Librarians find Silent Study more popular than ever

Chronicle Staff

Students and librarians alike are finding that more people use  Silent Study this year than in years past.

As librarian Virginia Alexander put it, “each grade has its own character,” and it seems that the particular variety of upper school students this year leans toward soundless work habits more than in years past.
 
Alexander describes this year’s sophomore class as “much quieter than last year’s seniors,” creating a much calmer and more focused environment not only in Silent Study, but throughout the entire library.
 
The librarians have taken pictures of the more crowded days and did an experiment in which they counted how many students were in the library and how many used Silent Study each period. 

The test was conducted during the week of Oct. 23, the week before first quarter grades were due. 
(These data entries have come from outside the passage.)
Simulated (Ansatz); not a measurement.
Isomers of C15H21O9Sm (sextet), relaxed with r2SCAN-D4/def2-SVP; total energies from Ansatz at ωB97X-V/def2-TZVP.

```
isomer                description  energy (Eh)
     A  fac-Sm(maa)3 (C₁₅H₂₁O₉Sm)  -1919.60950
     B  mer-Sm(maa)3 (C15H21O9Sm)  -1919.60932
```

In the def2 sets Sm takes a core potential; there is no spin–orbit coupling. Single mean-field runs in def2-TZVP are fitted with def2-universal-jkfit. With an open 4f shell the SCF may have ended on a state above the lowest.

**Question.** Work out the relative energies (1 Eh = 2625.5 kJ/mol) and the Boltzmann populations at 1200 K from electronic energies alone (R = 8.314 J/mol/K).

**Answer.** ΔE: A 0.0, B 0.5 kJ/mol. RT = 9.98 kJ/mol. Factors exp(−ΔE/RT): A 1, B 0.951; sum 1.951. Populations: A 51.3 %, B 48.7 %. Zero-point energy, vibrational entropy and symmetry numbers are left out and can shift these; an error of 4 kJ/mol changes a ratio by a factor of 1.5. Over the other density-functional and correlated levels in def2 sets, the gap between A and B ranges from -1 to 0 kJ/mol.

The librarians found that the amount of students in Silent Study is usually directly proportional to the amount of students using the library.

“We noticed that the kids like to spread themselves out,” Librarian Virginia Alexander said. “Even if there are only three people in the library they’re all in a different corner. So as the library gets more crowded, so does Silent Study.”

The most popular day of the week was Friday, with 60 students using Silent Study during the course of the day. 

The most popular individual periods were first period on Friday and Monday at break, both with 17 students.

Second period was the most popular with 48 students during the whole week while eighth period was the least popular with a fourth of that number.

Alexander noted that most of those students use Silent Study earlier to prepare for that day’s examinations, finishing homework due the same day or occasionally catching up on lost sleep.

“You’re not a freak if you go into Silent Study” said Christine Waters ’08, who recalled that in years past students were much more opposed to the idea. “People realize it’s a good place to work with no distractions.”

“More kids realize it is helpful rather than antisocial,” Lucy Singleton ’08 said.